The idea that public transportation relieves road congestion is both logical and popular, but the evidence for it is decidedly mixed. The "fundamental law of road congestion," for instance, suggests that transit fails to relieve traffic because latent demand for road space is so great. (The only hope of reducing congestion, according to this work, is establishing road fares.) So while there are any number of reasons to support the public funding of public transportation — sustainability, for instance, or social welfare — economists don't all find congestion relief to be one.
That debate just got a lot more interesting with some new work (via Paul Krugman) by Berkeley scholar Michael Anderson, who argues that "the net benefits of transit systems appear to be much larger than previously believed." By analyzing the impact of a Los Angeles transit strike in 2003, Anderson found that congestion did decrease considerably — but only on roads that paralleled heavy transit corridors. He suggests that previous research has focused too much on general metro traffic and not enough on the specific roads that transit is most likely to influence:
The intuition is straightforward: Transit is most attractive to commuters who face the worst congestion, so a disproportionate number of transit riders are commuters who would otherwise have to drive on the most congested roads at the most congested times. Since drivers on heavily congested roads have a much higher marginal impact on congestion than drivers on the average road, transit has a large impact on reducing traffic congestion.

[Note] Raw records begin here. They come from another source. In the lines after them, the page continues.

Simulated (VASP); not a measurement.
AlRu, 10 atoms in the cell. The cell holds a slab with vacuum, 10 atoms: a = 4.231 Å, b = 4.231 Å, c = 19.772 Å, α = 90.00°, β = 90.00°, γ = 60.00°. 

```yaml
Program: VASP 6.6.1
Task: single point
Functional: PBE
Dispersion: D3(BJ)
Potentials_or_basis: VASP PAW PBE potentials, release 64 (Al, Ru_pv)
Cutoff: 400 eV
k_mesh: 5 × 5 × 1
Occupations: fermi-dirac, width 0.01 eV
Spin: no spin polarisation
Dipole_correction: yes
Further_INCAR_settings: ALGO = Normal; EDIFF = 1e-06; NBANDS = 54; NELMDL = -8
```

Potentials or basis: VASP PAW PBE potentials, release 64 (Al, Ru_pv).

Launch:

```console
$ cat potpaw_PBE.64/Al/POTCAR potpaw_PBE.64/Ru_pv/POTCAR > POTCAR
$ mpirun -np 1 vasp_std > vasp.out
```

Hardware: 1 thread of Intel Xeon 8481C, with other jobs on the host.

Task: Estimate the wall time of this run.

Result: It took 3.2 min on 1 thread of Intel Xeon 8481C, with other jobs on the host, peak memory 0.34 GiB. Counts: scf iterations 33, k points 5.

In October of 2003, Los Angeles transit workers went on strike for 35 days, shutting down major bus and rail lines. Anderson looked at hourly traffic speed data on major L.A. freeways during this time. The data showed that, during peak periods, the average delay increased 47 percent on these roads. The effects were largest on freeways that paralleled transit — and statistically insignificant on roads in neighboring counties.
A few examples. On U.S. 101, for instance, which parallels the major Red Line subway, the average delay increased 90 percent during the strike, according to Anderson. For freeways that didn't parallel transit corridors, the average delay increased just 29 percent. The delay on 101 during morning peak, in particular, increased 123 percent; the morning delay on freeways that didn't parallel transit only went up 56 percent.
Anderson then extrapolates his findings to show the economic benefit of public transit to the city. Using some back-of-the-envelope calculations, he says the congestion relief provided by the Los Angeles system ranges between $1.2 billion and $4.1 billion per year. In other words, the high cost of constructing transit systems come with considerable economic gains. Anderson concludes:
Contrary to the conclusions in the existing transportation and urban economics literature, the congestion relief benefits alone may justify transit infrastructure investments.
The study is certain to stir the academic pot, and it will be interesting to see how transport economists respond. (Writing about the paper on his blog, Krugman likes the report's conclusions, but doesn't evaluate its calculations.) In any event, Anderson has made a valuable contribution to the research by emphasizing the fact that when it comes to transit's impact on congestion, not all roads are creating equal.